Three market disruptions jump-started reorganisation in the 2010s. First, cocaine production nearly tripled from 2014 to 2022, as coca eradication efforts in Colombia, Peru and Bolivia stalled and cultivation expanded. Meanwhile, demand for cocaine, long dominated by the US, became more global, spreading to Europe, Africa and the Asia-Pacific.
This had two major consequences: a rewiring of drug trafficking routes and huge windfalls. Brazil’s crime syndicate First Capital Command (PCC) made an estimated $40mn just over a decade ago. Now, since building a transcontinental pipeline to supply increased demand, it makes north of $1bn annually from cocaine alone.
Second, soaring gold prices triggered a criminal gold rush. Organised crime groups took over areas where wildcat gold miners operated, equipping and taxing them, and enabling a boom in output. In 2022, Latin America’s illegal mines accounted for over 11 per cent of global gold production (up from 6 per cent a decade earlier), out-earning cocaine in Colombia and Peru.
Last, during the 2010s, millions of Latin Americans (Venezuelans in particular) fled the dismal conditions created by mafias and mafia states. But these very crime groups made their flight into an industry, systematically taxing coyotes that ferry migrants and refugees (as well as kidnapping and ransoming migrants passing through Mexico), and reaping billions in profit annually.
Barring any sudden and unlikely ebbs in demand for the region’s illicit goods and services, reorganised crime is here to stay. And everyone should be worried, including Europe and the US.

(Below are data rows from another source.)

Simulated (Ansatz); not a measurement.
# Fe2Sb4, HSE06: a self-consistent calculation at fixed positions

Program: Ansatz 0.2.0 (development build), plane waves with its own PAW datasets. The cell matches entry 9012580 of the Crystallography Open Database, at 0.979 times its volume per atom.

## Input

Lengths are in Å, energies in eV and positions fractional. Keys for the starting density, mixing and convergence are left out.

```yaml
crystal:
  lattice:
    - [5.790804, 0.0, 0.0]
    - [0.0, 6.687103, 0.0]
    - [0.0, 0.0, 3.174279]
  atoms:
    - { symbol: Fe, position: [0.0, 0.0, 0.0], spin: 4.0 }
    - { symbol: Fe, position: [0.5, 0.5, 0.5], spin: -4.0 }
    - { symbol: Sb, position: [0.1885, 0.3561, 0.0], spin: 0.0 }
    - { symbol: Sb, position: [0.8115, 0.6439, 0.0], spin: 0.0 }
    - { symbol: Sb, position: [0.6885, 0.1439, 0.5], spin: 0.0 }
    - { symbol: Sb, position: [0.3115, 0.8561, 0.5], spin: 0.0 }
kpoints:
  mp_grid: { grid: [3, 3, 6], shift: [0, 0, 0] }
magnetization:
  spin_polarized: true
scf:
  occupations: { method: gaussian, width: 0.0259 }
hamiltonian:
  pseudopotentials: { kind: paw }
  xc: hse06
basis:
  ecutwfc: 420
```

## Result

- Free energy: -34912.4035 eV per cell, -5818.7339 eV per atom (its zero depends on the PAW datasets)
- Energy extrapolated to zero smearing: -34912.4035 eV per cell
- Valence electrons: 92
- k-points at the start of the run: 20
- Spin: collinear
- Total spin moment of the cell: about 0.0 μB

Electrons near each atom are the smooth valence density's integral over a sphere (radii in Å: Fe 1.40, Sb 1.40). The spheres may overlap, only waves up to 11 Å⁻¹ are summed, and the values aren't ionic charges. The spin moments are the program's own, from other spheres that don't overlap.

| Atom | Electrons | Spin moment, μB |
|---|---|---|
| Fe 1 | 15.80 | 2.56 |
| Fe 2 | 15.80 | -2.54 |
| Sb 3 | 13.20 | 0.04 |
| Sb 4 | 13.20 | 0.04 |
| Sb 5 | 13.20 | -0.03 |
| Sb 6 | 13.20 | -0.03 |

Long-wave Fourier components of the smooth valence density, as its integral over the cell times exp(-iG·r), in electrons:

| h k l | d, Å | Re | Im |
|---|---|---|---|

Reorganised crime threatens democracy — no small thing, given that Latin America remains the most democratic region in the global south. While mafias don’t seek to overthrow the government, they seed “parallel powers” — networks of corrupt politicians, judicial officials, and bureaucrats — that disable the state’s law enforcement capacities. Such powers are now surfacing in once unaffected countries and consolidating elsewhere, undermining democracy in Mexico, Honduras and Peru.
Latin America’s democracies lack a blueprint for combating transnational crime. While some see El Salvador President Nayib Bukele’s anti-gang crackdown as a model, this is a deceptive siren song — El Salvador’s mafias were poorer and weaker than those elsewhere, and the country is now an authoritarian police state.
The difficult truth: reorganised crime is in all likelihood too global a phenomenon for any one country alone to make an appreciable dent. The US and Europe should quit relegating Latin America to the back burner and prioritise partnering with regional governments to reduce the profitability and power of reorganised crime: consider the record number of fentanyl deaths, the overwhelmed US immigration system and the consequent nativist backlash.
The biggest risk is assuming that the cost of organised crime in Latin America can be contained. Left to its own devices, and subject to pure market forces, crime will keep innovating. And it will keep reorganising.